Posted On : 2013-12-22 03:29:10( TIMEZONE : IST )

Wipro - Company Update - Change in sales strategy delivering credibly - Centrum

Rating: Buy; Target Price: Rs620; CMP: Rs522; Upside: 19%

Change in sales strategy delivering credibly

We maintain Buy on Wipro with a revised TP of Rs620 (earlier Rs600). Wipro's non-top-10 client growth sluggishness, the key reason for its revenue underperformance vis-à-vis TCS, could change for the better. The account mining strategy through assigning client engagement managers to Mega and Gamma accounts has delivered good results within the Top-10 and hold substantive potential for the non-top 10 accounts as well. We also anticipate improved new account traction led by BFSI and Europe. In a recent meeting with the company, we felt that it is upbeat on encouraging revenue traction next year compared to FY14. We revise our estimates marginally and they remain higher than consensus.

- Wipro has lagged TCS in non-top-10 growth, but matches Top-10 growth: Wipro has come close to matching TCS' growth for the Top-client and the Top 6-10 clients while exceeding TCS' growth rate for the Top 2-5 (see table in attached report). While the sales engine seems to be smooth, with new account relationships accounting for over 3% of revenue by every Q4 over FY11-FY13 (vs. 2.6-3.5% for TCS), it has lagged TCS substantially in non-Top-10 client growth. We note that the same trend holds for both a 5-year and 2-year period. The key account strategy at Wipro seems to have delivered results helping it narrow the growth gap with TCS, at least for Top-10 clients.

- New sales leadership for BFSI and Europe to help improve traction with non-top-10: We expect Wipro to increase sales efforts in BFSI as it now has two senior leaders with P&L responsibilities for BFSI (one who was earlier with Infosys and the other was earlier Group CTO at a large UK retail bank). With an internal structure that provides incentives to collaborate, we expect BFSI traction to improve given the new senior leadership. Europe has also got thrust with a key senior hire in Ulrich Meister (formerly head of the Global System Integration business at T-Systems). While he does not hold a direct P&L responsibility, he still has revenue targets and will manage key client relationships.

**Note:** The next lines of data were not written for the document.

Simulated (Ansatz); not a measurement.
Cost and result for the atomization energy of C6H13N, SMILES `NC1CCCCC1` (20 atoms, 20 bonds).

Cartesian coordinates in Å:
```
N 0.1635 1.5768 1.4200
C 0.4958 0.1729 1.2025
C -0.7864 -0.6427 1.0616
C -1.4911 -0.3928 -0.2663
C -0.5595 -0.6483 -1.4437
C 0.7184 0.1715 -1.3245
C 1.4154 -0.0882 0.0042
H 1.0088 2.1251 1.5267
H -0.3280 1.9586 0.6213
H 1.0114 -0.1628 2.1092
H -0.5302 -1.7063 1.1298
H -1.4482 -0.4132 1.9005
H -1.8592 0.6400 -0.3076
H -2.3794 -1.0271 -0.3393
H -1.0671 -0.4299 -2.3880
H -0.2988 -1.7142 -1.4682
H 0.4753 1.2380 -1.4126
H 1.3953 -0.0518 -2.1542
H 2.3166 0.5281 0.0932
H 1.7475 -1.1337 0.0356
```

- Double counting revenue for internal credit to provide incentives to collaborate: With two leaders for BFSI, there is potential for conflict and turf-wars. But Wipro has a process-based approach to smoothen the kinks by allowing double-counting of revenue for internal recognition. While this structure has been in place earlier, the new emphasis on results will encourage proactive collaborative efforts across both P&L units and shadow P&L units (such as Continental Europe, Growth Markets etc).

- Increasing revenue and margin estimates; maintain Buy: Wipro is currently trading at 14.4x Oct'13-Sep'14 EPS and at a steep discount of 19% to Infosys in P/E terms. We modify our revenue estimates by reducing them slightly for FY14E (to account for furloughs which we had earlier anticipated to be curtailed), while increasing them for FY15E and FY16E for IT Svcs. We have also adjusted for the discontinuation of Wipro branded hardware - overall revenue impact of (1.1)% and (0.1)% impact on EPS. We maintain Buy and increase our TP to Rs620 (14x 1-Year Fwd EPS).